In the middle of October, the Kazakhstani delegation visited Afghanistan on a humanitarian mission. This visit doesn’t mean that Kazakhstan has officially recognized the movement, according to Mukhtar Tleuberdi, deputy minister of foreign affairs.
In the middle of this month, Special Representative of the President of the Republic of Kazakhstan for International Cooperation Erzhan Kazykhan visited Kabul, the capital of the country which has been ruled by the Taliban since August 2021.
As Kazakhstan’s deputy foreign minister noted, the new government of Afghanistan wants to be recognized by the international community but this is impossible unless the U.N. Security Council expels the country out of the list of designated terrorist groups.
“As a full member of the Security Council Russia is trying to bring up the issue to consider and probably to expel the Taliban out of the list of terrorist groups. However, it all depends on the Taliban that has to respect the international law and obligations to other countries, as well as to not support religious terrorism and extremism or threaten other countries,” Tleuberdi said.
Moreover, the Ministry of Foreign Affairs says that Kazakhstan doesn’t recognize the Taliban movement and the Kazakhstani delegation has visited Afghanistan with only one purpose – humanitarian help to the people of Afghanistan.
“It was a special humanitarian mission to help Afghanistan because like all of the international community our country is eager to prevent a possible economic collapse and a subsequent humanitarian crisis in Afghanistan. If we fail to do so, we can see consequences such as the growth of drug trafficking, religious extremism and maybe an increased flow of refugees,” the deputy minister said.

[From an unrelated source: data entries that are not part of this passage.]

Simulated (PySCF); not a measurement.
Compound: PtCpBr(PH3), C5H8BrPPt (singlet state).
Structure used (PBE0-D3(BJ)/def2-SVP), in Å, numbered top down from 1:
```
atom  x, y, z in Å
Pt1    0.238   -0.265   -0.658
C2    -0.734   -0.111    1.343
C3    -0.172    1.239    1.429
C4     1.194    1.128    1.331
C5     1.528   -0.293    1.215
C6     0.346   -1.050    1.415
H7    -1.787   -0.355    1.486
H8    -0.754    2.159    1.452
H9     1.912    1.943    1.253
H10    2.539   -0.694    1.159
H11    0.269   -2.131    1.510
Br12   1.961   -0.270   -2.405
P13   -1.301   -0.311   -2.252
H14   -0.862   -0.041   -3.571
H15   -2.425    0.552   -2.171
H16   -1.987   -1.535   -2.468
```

Another goal of the Kazakhstani delegation in Afghanistan was the creation of a sort of new economic relations to “prevent the Afghan economy from complete deterioration.”
After a series of meetings Kazakhstan’s diplomats were able to negotiate humanitarian help of 5,000 tons of flour to the people of Afghanistan.
According to the World Food Program (WFP) and Food and Agricultural Organization (FAO), about 23 million Afghans are in danger of severe famine.